Regularity and chaos in 0+ states of the interacting boson model using quantum measures

TL;DR

This paper investigates quantum chaos in 0+ states of the interacting boson model, analyzing energy dependence and stability of regularity using statistical measures, and compares results with classical chaos studies.

Contribution

It provides the first detailed quantum chaotic dynamics at zero angular momentum near the arc of regularity, linking quantum and classical chaos measures in the interacting boson model.

Findings

Energy dependence of chaos is characterized for the first time.

The arc of regularity remains stable with increasing boson number.

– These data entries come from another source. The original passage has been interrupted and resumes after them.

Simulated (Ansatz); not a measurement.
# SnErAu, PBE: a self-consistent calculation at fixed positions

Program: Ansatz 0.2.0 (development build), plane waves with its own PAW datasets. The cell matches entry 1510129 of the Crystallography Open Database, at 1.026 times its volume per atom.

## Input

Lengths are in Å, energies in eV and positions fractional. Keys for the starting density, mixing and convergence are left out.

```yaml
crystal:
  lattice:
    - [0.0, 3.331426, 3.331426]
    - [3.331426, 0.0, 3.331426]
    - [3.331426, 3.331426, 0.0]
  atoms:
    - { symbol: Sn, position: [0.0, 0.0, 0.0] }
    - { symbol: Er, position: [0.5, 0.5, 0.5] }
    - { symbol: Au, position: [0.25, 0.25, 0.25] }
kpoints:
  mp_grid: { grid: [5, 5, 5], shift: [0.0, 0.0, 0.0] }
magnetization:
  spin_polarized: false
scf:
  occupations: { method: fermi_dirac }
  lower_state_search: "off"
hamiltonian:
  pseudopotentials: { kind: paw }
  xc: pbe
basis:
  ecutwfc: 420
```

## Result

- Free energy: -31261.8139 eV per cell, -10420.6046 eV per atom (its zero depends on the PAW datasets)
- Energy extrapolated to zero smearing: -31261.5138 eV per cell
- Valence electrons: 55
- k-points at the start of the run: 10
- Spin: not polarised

Quantum chaos results align with classical chaos studies.

Abstract

Statistical measures of chaos have long been used in the study of chaotic dynamics in the framework of the interacting boson model. The use of large number of bosons renders additional studies of chaos possible, that can provide a direct comparison with similar classical studies of chaos. We intend to provide complete quantum chaotic dynamics at zero angular momentum in the vicinity of the arc of regularity and link the results of the study of chaos using statistical measures with those of the study of chaos using classical measures. Statistical measures of chaos are applied on the spectrum and the transition intensities of 0+ states in the framework of the interacting boson model. The energy dependence of chaos is provided for the first time using statistical measures of chaos. The position of the arc of regularity was also found to be stable in the limit of large boson numbers. The results of the study of chaos using statistical measures are consistent with previous studies using classical measures of chaos, as well as with studies using statistical measures of chaos, but for small number of bosons and states with angular momentum greater than 2.